8.4 KiB

Raw Blame History

layout
doc_page

Ingestion Spec

A Druid ingestion spec consists of 3 components:

{
  "dataSchema" : {...}
  "ioConfig" : {...}
  "tuningConfig" : {...}
}

Field	Type	Description	Required
dataSchema	JSON Object	Specifies the the schema of the incoming data. All ingestion specs can share the same dataSchema.	yes
ioConfig	JSON Object	Specifies where the data is coming from and where the data is going. This object will vary with the ingestion method.	yes
tuningConfig	JSON Object	Specifies how to tune various ingestion parameters. This object will vary with the ingestion method.	no

DataSchema

An example dataSchema is shown below:

"dataSchema" : {
  "dataSource" : "wikipedia",
  "parser" : {
    "type" : "string",
    "parseSpec" : {
      "format" : "json",
      "timestampSpec" : {
        "column" : "timestamp",
        "format" : "auto"
      },
      "dimensionsSpec" : {
        "dimensions": ["page","language","user","unpatrolled","newPage","robot","anonymous","namespace","continent","country","region","city"],
        "dimensionExclusions" : [],
        "spatialDimensions" : []
      }
    }
  },
  "metricsSpec" : [{
    "type" : "count",
    "name" : "count"
  }, {
    "type" : "doubleSum",
    "name" : "added",
    "fieldName" : "added"
  }, {
    "type" : "doubleSum",
    "name" : "deleted",
    "fieldName" : "deleted"
  }, {
    "type" : "doubleSum",
    "name" : "delta",
    "fieldName" : "delta"
  }],
  "granularitySpec" : {
    "segmentGranularity" : "DAY",
    "queryGranularity" : "NONE",
    "intervals" : [ "2013-08-31/2013-09-01" ]
  }
}

Field	Type	Description	Required
dataSource	String	The name of the ingested datasource. Datasources can be thought of as tables.	yes
parser	JSON Object	Specifies how ingested data can be parsed.	yes
metricsSpec	JSON Object array	A list of aggregators.	yes
granularitySpec	JSON Object	Specifies how to create segments and roll up data.	yes

Parser

If type is not included, the parser defaults to string.

String Parser

Field	Type	Description	Required
type	String	This should say `string`.	no
parseSpec	JSON Object	Specifies the format of the data.	yes

Protobuf Parser

Field	Type	Description	Required
type	String	This should say `protobuf`.	no
parseSpec	JSON Object	Specifies the format of the data.	yes

ParseSpec

If format is not included, the parseSpec defaults to tsv.

JSON ParseSpec

Field	Type	Description	Required
format	String	This should say `json`.	no
timestampSpec	JSON Object	Specifies the column and format of the timestamp.	yes
dimensionsSpec	JSON Object	Specifies the dimensions of the data.	yes

JSON Lowercase ParseSpec

This is a special variation of the JSON ParseSpec that lower cases all the column names in the incoming JSON data. This parseSpec is required if you are updating to Druid 0.7.x from Druid 0.6.x, are directly ingesting JSON with mixed case column names, do not have any ETL in place to lower case those column names, and would like to make queries that include the data you created using 0.6.x and 0.7.x.
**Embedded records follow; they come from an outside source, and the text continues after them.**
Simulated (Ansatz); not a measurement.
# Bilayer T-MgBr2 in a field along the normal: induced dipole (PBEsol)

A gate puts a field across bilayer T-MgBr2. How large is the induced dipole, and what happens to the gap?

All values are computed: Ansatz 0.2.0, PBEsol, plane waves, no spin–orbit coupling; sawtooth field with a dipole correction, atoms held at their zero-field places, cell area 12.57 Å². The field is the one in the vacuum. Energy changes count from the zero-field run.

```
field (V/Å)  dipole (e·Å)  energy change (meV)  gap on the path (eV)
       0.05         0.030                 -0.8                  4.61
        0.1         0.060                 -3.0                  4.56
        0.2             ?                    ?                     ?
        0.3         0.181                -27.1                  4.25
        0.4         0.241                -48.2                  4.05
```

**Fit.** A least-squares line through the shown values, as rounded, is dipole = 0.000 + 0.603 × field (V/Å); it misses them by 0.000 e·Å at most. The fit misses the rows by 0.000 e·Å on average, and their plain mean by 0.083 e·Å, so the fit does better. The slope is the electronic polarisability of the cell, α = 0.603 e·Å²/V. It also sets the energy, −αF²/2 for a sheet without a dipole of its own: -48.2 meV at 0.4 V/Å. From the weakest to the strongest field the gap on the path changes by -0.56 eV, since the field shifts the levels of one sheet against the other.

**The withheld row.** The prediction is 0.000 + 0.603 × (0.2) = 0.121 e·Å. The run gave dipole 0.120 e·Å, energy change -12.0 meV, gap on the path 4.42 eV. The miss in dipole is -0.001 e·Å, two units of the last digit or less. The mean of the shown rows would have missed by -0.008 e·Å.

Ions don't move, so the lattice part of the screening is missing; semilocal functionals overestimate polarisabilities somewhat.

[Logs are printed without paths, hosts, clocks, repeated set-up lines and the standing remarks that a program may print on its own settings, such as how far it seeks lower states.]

Field	Type	Description	Required
format	String	This should say `jsonLowercase`.	yes
timestampSpec	JSON Object	Specifies the column and format of the timestamp.	yes
dimensionsSpec	JSON Object	Specifies the dimensions of the data.	yes

CSV ParseSpec

Field	Type	Description	Required
format	String	This should say `csv`.	yes
timestampSpec	JSON Object	Specifies the column and format of the timestamp.	yes
dimensionsSpec	JSON Object	Specifies the dimensions of the data.	yes
listDelimiter	String	A custom delimiter for multi-value dimensions.	no (default == ctrl+A)
columns	JSON array	Specifies the columns of the data.	yes

TSV ParseSpec

Field	Type	Description	Required
format	String	This should say `tsv`.	yes
timestampSpec	JSON Object	Specifies the column and format of the timestamp.	yes
dimensionsSpec	JSON Object	Specifies the dimensions of the data.	yes
delimiter	String	A custom delimiter for data values.	no (default == \t)
listDelimiter	String	A custom delimiter for multi-value dimensions.	no (default == ctrl+A)
columns	JSON String array	Specifies the columns of the data.	yes

Timestamp Spec

Field	Type	Description	Required
column	String	The column of the timestamp.	yes
format	String	iso, millis, posix, auto or any Joda time format.	no (default == 'auto'

DimensionsSpec

Field	Type	Description	Required
dimensions	JSON String array	The names of the dimensions. If this is an empty array, Druid will treat all columns that are not timestamp or metric columns as dimension columns.	yes
dimensionExclusions	JSON String array	The names of dimensions to exclude from ingestion.	no (default == []
spatialDimensions	JSON Object array	An array of spatial dimensions	no (default == []

GranularitySpec

The default granularity spec is uniform.

Uniform Granularity Spec

This spec is used to generated segments with uniform intervals.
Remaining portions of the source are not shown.